Hi community, I would like to use the CTranslate2 ...
# ask-for-help
m
Hi community, I would like to use the CTranslate2 framework to enable fast transformer inference with converted marianMT model for translation (https://opennmt.net/CTranslate2/guides/transformers.html#marianmt) I managed to use custom runner to do
batch_size=1
inference, but the problem is when I try to do adaptive-batching inference. I tried to save the model with
cloudpickle
using the following code:
Copy code
import ctranslate2
import transformers

model_path = "/home/matthieu/Deployment/CTranslate2/opus-mt-fr-en/default"

translator = ctranslate2.Translator(model_path, device="cuda")
tokenizer = transformers.AutoTokenizer.from_pretrained(model_id)
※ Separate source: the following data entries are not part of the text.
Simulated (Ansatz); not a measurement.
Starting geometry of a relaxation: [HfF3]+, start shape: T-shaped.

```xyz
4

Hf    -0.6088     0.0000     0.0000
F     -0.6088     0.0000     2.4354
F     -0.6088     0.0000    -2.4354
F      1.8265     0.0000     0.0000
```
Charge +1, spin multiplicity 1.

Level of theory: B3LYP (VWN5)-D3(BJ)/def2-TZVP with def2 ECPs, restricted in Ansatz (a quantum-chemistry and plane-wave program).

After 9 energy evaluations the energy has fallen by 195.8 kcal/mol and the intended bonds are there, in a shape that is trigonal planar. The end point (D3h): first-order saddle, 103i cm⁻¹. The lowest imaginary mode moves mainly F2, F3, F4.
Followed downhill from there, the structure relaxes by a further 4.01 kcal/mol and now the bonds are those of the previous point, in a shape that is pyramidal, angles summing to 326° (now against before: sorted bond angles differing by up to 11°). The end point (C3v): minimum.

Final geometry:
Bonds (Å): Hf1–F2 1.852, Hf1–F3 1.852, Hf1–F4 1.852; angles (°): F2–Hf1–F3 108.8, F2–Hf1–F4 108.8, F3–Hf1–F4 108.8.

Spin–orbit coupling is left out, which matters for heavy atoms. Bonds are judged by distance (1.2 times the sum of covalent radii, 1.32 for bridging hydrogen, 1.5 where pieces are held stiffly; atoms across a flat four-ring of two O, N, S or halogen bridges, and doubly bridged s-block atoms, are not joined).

saved_model = bentoml.picklable_model.save_model(
    "CT2_default_opus-mt-fr-en",    # model name in the local model store 
    translator,    # model instance being saved
    signatures={    # model signatures for runner inference
        "__call__": {
            "batchable": True,
            }
    }
)

print(f"Model saved: {saved_model}")
but got the following error:
Copy code
converting 'CT2_default_opus_mt_fr_en' to lowercase: 'ct2_default_opus_mt_fr_en'
Traceback (most recent call last):
File "/home/matthieu/Code/Python/CTranslate2/MarianMT.py", line 125, in
saved_model = bentoml.picklable_model.save_model(
File "/home/matthieu/anaconda3/envs/ctranslate2_py3.8/lib/python3.8/site-packages/bentoml/_internal/frameworks/picklable.py", line 145, in save_model
cloudpickle.dump(model, f)
File "/home/matthieu/anaconda3/envs/ctranslate2_py3.8/lib/python3.8/site-packages/cloudpickle/cloudpickle_fast.py", line 55, in dump
CloudPickler(
File "/home/matthieu/anaconda3/envs/ctranslate2_py3.8/lib/python3.8/site-packages/cloudpickle/cloudpickle_fast.py", line 632, in dump
return Pickler.dump(self, obj)
TypeError: cannot pickle 'ctranslate2.translator.Translator' object
Do you have any idea on how could I enable adaptive-batching with this CTranslate2 framework?
⬆️ 1
👀 1
🍱 1